In 1920s North Carolina young Rufus leaves his family knowing nobody will miss him. He carries haunting secrets buried deep in his memory. When he falls in with the O’Haras he believes he found a home. He learns to make white lightening and prospers in selling it. Running moonshine leads him to dark places where he encounters rough culprits. A scheme gone wrong lands him in prison where he confronts the demons in his past.
After her mother’s killed in a feud, fifteen year-old Jolene O’Hara must fend for her younger brothers by herself. To survive she delves into the whiskey trade, turning heat up on the feud. From the illegal liquor boom of Prohibition she rakes in a fortune. With her charismatic ways she dares to wear men’s clothes and wield a Smith and Wesson. She attracts admirers, both male and female. The arrival of the Great Depression sends Jolene on a downward spiral. She suffers the loss of her business and people close to her.
Now out of prison Rufus gets what he longed for, he’s the only person Jolene can turn to. The looming feud added to her heavy drinking puts their relationship on a track to disaster.
Assessment:
Plot: The Prohibition era has long been the subject of novels, film, and television. Rather than sticking with tried-and-true depictions of affluent gangsters, Angle takes a more novel approach by focusing on the moonshine brewers in the backwoods.

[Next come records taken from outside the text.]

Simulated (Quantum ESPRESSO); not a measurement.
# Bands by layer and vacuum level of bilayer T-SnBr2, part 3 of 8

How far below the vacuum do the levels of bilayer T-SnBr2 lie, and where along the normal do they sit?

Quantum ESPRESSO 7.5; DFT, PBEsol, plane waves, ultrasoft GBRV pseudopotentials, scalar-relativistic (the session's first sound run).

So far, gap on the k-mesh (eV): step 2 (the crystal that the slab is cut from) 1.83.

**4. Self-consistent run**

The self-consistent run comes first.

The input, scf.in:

Prose/Style: Angle’s use of dialect and phonetic spelling can be jarring at first, but the reader soon falls under the spell of the poetic rhythm of Rufus’s narration.
Originality: Angle’s gritty tale pushes the boundaries of what readers may come to expect in the genre. As Rufus and Jolene they a living selling whiskey in the era of Prohibition, they come across a host of unsavory characters, deepening an age-old family feud.
Character Development/Execution: Rufus and Jolene are colorful characters who leap off the page. Evocative descriptions immerse the readers in the gritty underbelly of 1920s and 1930s North Carolina.